Outsider finds it interesting and just a bit baffling that someone who would advocate that financially-stressed female victims of domestic violence should be able to raid their superannuation accounts simply to put food on the table has become the Minister for Women’s Economic Security.
Outsider is, of course, referring to none other than “persevering” Jane Hume who will fit this key portfolio responsibility into her already busy schedule as Minister for Superannuation, Financial Services and the Digital Economy.
Senator Hume was amongst a bevy of Coalition females to find themselves promoted as the Prime Minister, Scott Morrison, undertook some feminine reshaping of his Cabinet amid the fall-out from the Brittany Higgins Parliament House rape allegations and the controversy surrounding the historical and unproven rape allegations against the no longer Attorney-General, Christian Porter.

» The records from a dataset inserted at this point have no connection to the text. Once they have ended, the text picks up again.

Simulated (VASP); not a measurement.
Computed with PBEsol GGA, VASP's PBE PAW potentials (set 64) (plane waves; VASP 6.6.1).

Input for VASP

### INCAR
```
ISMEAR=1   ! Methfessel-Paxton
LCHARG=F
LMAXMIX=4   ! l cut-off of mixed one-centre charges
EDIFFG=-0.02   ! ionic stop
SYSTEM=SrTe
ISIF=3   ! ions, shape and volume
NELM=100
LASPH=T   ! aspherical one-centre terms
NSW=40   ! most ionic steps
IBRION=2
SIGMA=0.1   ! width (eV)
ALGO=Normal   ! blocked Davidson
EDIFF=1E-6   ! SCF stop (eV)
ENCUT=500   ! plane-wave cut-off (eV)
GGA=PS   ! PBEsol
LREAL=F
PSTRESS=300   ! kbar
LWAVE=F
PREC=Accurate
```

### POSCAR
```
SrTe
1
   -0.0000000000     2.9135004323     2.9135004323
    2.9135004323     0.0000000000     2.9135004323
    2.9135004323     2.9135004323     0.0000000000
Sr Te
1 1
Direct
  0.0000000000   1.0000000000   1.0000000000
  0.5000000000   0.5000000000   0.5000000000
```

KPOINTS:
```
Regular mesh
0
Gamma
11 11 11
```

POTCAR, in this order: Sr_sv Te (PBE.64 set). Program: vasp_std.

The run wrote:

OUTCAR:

By Outsider’s observation, while Hume has been a popular minister amongst many women in the financial services sector, she is not quite so much the flavour of the month, year or even decade amongst those who might describe themselves as being of a somewhat left-leaning persuasion, not that she probably cares.
But let it be said that not only has Hume worked for the likes of NAB, Rothschild and Deutsche Bank she has also worked as a “senior strategic policy adviser for AustralianSuper” – something which makes her pre-parliamentary careers look almost bipartisan even if her Parliamentary track-record says otherwise.
But back to the question of whether female victims of domestic violence should obtain early access to their superannuation, and Outsider really does wonder whether Hume ought to read Jess Hill’s book on domestic violence – See What You Made Me Do – and when she is finished perhaps lend it to her boss.
Outsider feels that Prime Minister Morrison might find reading such a book useful in fulfilling his self-appointed role as the co-chair of the new cabinet taskforce that is overseeing the government’s response to women’s equality, women’s safety, women’s economic security, and women’s health and wellbeing.